If there is to be a valid ranking system it needs to represent something or else it has no meaning. Five thumbs up on every lens Fuji makes tells no one anything. Not all lenses are created equal. That does not mean they are "bad lenses." Personally I would rather know the warts of a particular lens before I buy it. That's why I don't pay much attention to lens reviews on line. Most are pretty worthless.

You can't have a perfect lens with glass that size. I agree with your comments though.

There is no perfect lens. Every design, Sonnar, Planer, etc. has trade offs and some will be better in one area and a different design in another area. The best lens for a given person is the one that fits best with the type of rendering a person wants and needs for his selectee genre.

I think you must have completely misunderstood my response. I was complementing you. Why are you lecturing on the current propensity of American society and the Milenials' desire for an all A system? I am vehemently opposed to that nonsense. You know where I went to school and that I spent 30 years in the military right?

We don't give out As. But if I were rating the Fuji 23/35/50 F2s, I would give them an A. But I agree with your review.

It's not a personal affront, nor a lecture, Greg (IMHO). I think you completely misunderstood the thoughts that came to his mind in response, so eloquently expressed. Not so much as a response to you, but as a general observation of a lot that goes on here and in other brand forums when it comes to gear (you just happened to be the catalyst).

I for one agree that too many people nowadays don't appreciate nuanced shades of gray, only assessing gear in stark black or white. I remember how converts from film on this site used to speak about lens IQ, and subtle nuances in how they render, not in terms of magic and such. I miss that - but Truman is a throwback in that sense, and I for one quite appreciate his perspectives from his experience.
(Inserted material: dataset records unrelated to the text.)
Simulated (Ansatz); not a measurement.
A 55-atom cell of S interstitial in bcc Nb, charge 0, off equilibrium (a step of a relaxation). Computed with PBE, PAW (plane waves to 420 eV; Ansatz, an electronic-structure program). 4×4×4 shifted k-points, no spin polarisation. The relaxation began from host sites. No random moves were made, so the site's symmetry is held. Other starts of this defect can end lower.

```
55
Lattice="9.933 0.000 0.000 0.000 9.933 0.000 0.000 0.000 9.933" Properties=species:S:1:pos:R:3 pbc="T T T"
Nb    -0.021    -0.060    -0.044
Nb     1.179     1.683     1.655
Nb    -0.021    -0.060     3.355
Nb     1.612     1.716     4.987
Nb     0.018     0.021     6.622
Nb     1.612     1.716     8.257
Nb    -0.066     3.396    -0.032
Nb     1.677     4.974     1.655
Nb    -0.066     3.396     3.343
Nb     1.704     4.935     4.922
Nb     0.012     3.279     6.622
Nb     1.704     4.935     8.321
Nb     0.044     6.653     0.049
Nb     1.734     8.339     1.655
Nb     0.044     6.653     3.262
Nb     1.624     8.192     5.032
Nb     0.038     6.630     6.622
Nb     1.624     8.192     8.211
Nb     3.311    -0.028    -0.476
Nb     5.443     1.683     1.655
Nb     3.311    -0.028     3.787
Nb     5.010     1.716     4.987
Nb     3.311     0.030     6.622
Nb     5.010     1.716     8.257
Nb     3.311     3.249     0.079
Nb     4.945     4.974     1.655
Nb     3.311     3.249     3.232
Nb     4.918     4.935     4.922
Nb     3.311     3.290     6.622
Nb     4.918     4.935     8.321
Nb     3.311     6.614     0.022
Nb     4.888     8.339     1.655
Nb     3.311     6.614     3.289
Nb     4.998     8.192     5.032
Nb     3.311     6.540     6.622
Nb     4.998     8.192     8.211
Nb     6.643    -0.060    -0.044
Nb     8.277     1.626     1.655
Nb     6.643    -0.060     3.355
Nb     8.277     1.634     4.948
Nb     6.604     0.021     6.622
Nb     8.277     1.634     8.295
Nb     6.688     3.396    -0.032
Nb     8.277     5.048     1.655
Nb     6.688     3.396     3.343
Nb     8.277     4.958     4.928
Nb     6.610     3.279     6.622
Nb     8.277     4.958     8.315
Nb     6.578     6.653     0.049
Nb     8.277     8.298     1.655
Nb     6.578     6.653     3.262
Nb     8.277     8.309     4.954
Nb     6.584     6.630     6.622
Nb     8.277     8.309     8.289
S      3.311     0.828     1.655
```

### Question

Greg, Bob is right - that was not directed at you but you provided the lead in line.  Lens design is hard.  It is particularly difficult for aircraft reconnaissance cameras and even more difficult with the camera is in space.  When I was at FCI I spend more time than I wanted to in upstate New York (which can suck in the winter   ) either at Kodak or the Corning research campus working with those guys on lenses for our cameras.  Many times Corning had to cook up a new glass formulation.  Many times new methods in coatings or polishing were required.  Of course Corning and Kodak used charts to test design and test prototypes but no final decision was made until we mounted a lens and flew it on a couple of test ranges.  One was our Long Island range for humid atmosphere test and one in the desert - China Lake or Groom Lake (depending on the final customer) were popular spots to see how it handled heat currents.  Images were then given to experienced PI's to give an evaluation of the produced images.  It was the human's input that the prime factor as the final product was for the PI's to derive information from the scene.

Thinking about this last night it seems that when the design tool used primarily to test design prototypes, the MTF went main stream, its importance was overhyped.  It's a good tool.  However, it only addresses one aspect of the lens performance.  It is a great tool to check the ray tracing algorithms used in design.  However, there is a lot more to a lens than a good amplitude spectral response.  The MTF does not even address the phase response of the lens spatial frequency response.  But it gives a nice pretty chart and numbers.  It is objective but only about the spacial spectral response of the lens.  The unfortunate thing for many lens properties - there is not a set of numbers that describe what is a good rendering by the lens and what isn't.  Couple that with the fact that everyone's priorities of the importance of the different aspects of a lens rendering and even more confusion arises.

There is no magic number that tells people if they will like how a given lens will render an object on the sensor.  For a test chart - the MTF is a start but not a lot of people buy a lens to take pictures of test charts.

One of my favorite lenses is the Leica 50 Cron - the Type 3 model.  I don't particularly like the Type 4 model.  It is a lens with nice smooth rendering and is very flexible because of that.  I am reminded of this lens by the Fuji 35 f.4. Does the type 3 have a few warts - sure but I know them and they are easy to work around.  To be honest when I got the Fuji 50 f2, I was disappointed.  I guess the 56 f1.2 had my expectations too high.  The 50 f2 does have a  wart - certain background can generate poor rough bokeh that can be distracting.  Working with it I found that by changing the way I approach a scene - maybe only move to the right or left by a foot or so I could mitigate the distracting background by changing how how a specular reflection of point source of light hit the lens.

I forced myself to use this lens almost exclusively at the track and after awhile as I learned the strengths and weaknesses of the lens I have grown to really like it.  I have the small 3L Peak Design sling pouch for my Pro3.  Today the 50 is either on the camera or in the pouch. In is a constant companion with the 35 f1.4 and Pro3.

I bought the 50-140 f2.8 for the track.  Wonderful lens.  I would give this a 5 star zoom rating.  However, I sold it because I found between the 50 and 90, I could cover 95% of what I used the 50-140 for.  I found that even with a zoom, 90 mm was the sweet spot of what I used at the track and the 90 was better and the 90 was faster and the 90 was smaller and lighter.  OIS is fine but shooting at shutter speeds to freeze a galloping horse - OIS is irrelevant to even a negative.  So while the 50-140 is an A grade lens - it's not one I would use.  The good news was I bought it on sale and I didn't lose much on it.  For the few times I need to use a zoom the 55-200 works just fine.  I did my buy wife the 18-55 as she learns on my H1 as I got tired being her "lens changing boy."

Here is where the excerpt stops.